For the first time in history the Federal Communications Commission bypassed a commission vote and released its annual report on competition in the video marketplace Friday — a move Republicans said was intended to avoid scrutiny of new rules the agency is developing for traditional video providers.
The agency’s Media Bureau dropped the 17th annual report Friday, a departure from the 16 prior reports all voted on by commissioners before release.
Republican FCC Commissioners Ajit Pai and Michael O’Rielly described the move as typical Friday Washington politics, when agencies purposefully time releases to get little notice before the weekend.
“Who’s afraid of a commission vote?” the commissioners said in statement late Friday. “Charged by Congress in 1992 with the duty to provide an annual report on the status of competition in the market for the delivery of video programming, the commission today, for the first time, punts this responsibility to the Media Bureau instead of bringing the proposed report to the commissioners for a vote, as has occurred 16 times in the past.”

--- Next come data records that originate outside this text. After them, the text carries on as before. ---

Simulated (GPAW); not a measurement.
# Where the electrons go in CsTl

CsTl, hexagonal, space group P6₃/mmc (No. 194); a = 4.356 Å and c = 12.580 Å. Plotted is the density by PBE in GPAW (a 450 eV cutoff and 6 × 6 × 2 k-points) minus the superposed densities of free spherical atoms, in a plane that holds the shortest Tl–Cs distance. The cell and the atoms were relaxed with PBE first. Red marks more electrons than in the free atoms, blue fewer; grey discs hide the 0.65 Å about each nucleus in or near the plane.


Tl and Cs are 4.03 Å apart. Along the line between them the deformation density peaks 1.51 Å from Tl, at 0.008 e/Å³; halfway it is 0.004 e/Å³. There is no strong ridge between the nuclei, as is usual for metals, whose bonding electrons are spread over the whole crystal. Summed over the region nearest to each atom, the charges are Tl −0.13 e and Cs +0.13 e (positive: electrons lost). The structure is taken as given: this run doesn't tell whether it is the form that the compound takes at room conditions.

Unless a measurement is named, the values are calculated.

The report comprised of data from 2013 to 2014 found the second decline in a row in cable video subscriptions, a trend that has only occurred the last two years in all 17 years of reports.
Mutichannel video programming distributor (MVPDs) subscribers fell from 101.7 million households to 101.6 million, with cable specifically falling from 55.1 million to 53.7 million. Telephone MVPD subscriptions rose 11.8 million in 2013 to 13.2 million households, with satellite video subscriptions holding steady at 34.4 million.
Despite the decline the FCC reported increased revenues in the cable market, up 1.3 percent from $61.5 billion in 2013 to $62.3 billion in 2014 as a result of providers “raising the prices charged for video services.” Satellite provider revenue rose 5.2 percent from $38.6 billion to $40.6 billion.
Though prices did go up, they failed to keep pace with programming costs, according to the report, which found “the average video profit margin for the three largest cable MVPDs (by subscribers) fell from 19.2 percent to 17.3 percent” in 2014.
The report found the online video industry, represented by streaming services like Netflix, Amazon and Hulu, continue to bring more competition to the marketplace, “expanding the amount of video content available to consumers through original programming and new licensing agreements with traditional content creators.”
“Some OVDs [online video distributors], like Netflix, have invested in their own servers, content delivery networks, and other infrastructure to facilitate the delivery of video programming to consumers,” the report reads. “Technology companies like Amazon, Apple, and Google continue to deliver solutions that include Internet infrastructure, software, devices, and video programming.”
In 2014, 90.9 million U.S. households with high-speed data connections used an average of 7.3 Internet-connected devices, including gaming consoles, media streaming devices, Internet-connected TVs and Blu-ray players, tablets, and home computers. Several OVDs reported video content growing hand-in-hand with consumers’ use of mobile devices.
The findings come as the agency mulls new regulations that would compel cable providers to make their programming available on third-party set-top boxes, giving consumers a choice to buy a box from a company like Google instead of renting them monthly from cable providers like Comcast or Verizon.
According to a congressional survey cited by the FCC as justification for the proposed rules, the set-top box lease market nets cable providers almost $20 billion annually through set-top box leases, and cost the average U.S. consumer $231 per year.
“Our goal should not be to unlock the box; it should be to eliminate the box,” Pai said during the FCC’s February open meeting, where the rules were advanced. “If you are a cable customer and you don’t want to have a set-top box, you shouldn’t be required to have one. This goal is technically feasible, and it reflects most consumers’ preferences — including my own.”
Pai and O’Rielly argue the market isn’t in need of FCC intervention, since the growing adoption of apps and streaming services — described in the agency’s own report — is already creating competition in the market.
“Perhaps we shouldn’t be surprised by this move to sneak out the door on a Friday afternoon 117 pages of rationalizations for the commission’s various ill-advised attempts to micromanage a market that is objectively more vibrant and competitive than at any time in history,” Pai and O’Rielly said Friday.
“After all,” they continued, “the last two Wireless Competition Reports met the same fate. It’s bad enough that our input on circulated and meeting items is typically ignored, but this disturbing trend of skipping the Eighth Floor entirely must be reversed, and is worthy of Congressional attention.”